I think the problem is yours, Trevor.
I’m not yet 50 and amazed at the modesty of the younger guys. Starting in 7th grade, we had to shower after every gym glass every day so you just got over the modesty.
When I’m in the locker room changing, I really don’t take time to check out the naked bodies around me. I’m not at all uncomfortable and really don’t get why anyone would be. You’ve seen one naked guy, you’ve seen them all. I don’t have a problem averting my eyes when necessary.
LOL, “BACK IN MY DAY WE DID THIS SHIT ON THE REGULAR.”
Please shut up.
LOL, MY BLOG, FRIEND!
Well said!!!
Isn’t professing to averting your eyes “when necessary” a tacit admission about the lack of desirability of the sight placed before them?

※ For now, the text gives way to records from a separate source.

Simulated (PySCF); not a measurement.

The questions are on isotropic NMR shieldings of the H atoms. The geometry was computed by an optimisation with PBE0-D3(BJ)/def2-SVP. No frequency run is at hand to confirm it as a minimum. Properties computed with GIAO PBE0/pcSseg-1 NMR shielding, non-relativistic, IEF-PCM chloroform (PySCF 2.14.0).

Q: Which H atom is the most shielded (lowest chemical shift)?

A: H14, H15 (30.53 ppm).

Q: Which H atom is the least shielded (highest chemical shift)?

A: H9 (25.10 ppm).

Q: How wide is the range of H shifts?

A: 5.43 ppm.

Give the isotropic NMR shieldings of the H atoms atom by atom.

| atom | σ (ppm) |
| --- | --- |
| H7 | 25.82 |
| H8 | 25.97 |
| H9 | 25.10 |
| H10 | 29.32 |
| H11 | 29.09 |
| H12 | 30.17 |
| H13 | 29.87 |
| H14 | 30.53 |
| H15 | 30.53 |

Hmmm…actually, I’ve always wondered about the guys who DON’T walk naked from their locker to and from the showers. You get bare-assed at your locker, and you’re certainly going to take the shower naked — so what’s the point of wrapping a towel around yourself for the walk to and fro? Prudery in a men’s locker room? I don’t get it.
It’s clear, you have given this a lot of thought. Now it’s time to give some thought to why you give so much thought to such things. Please think about this.
I thought about that, but I don’t think the thoughts I subsequently thought about were worth thinking.
Am I the only one who agrees with Trevor, and is somewhat creeped out by this?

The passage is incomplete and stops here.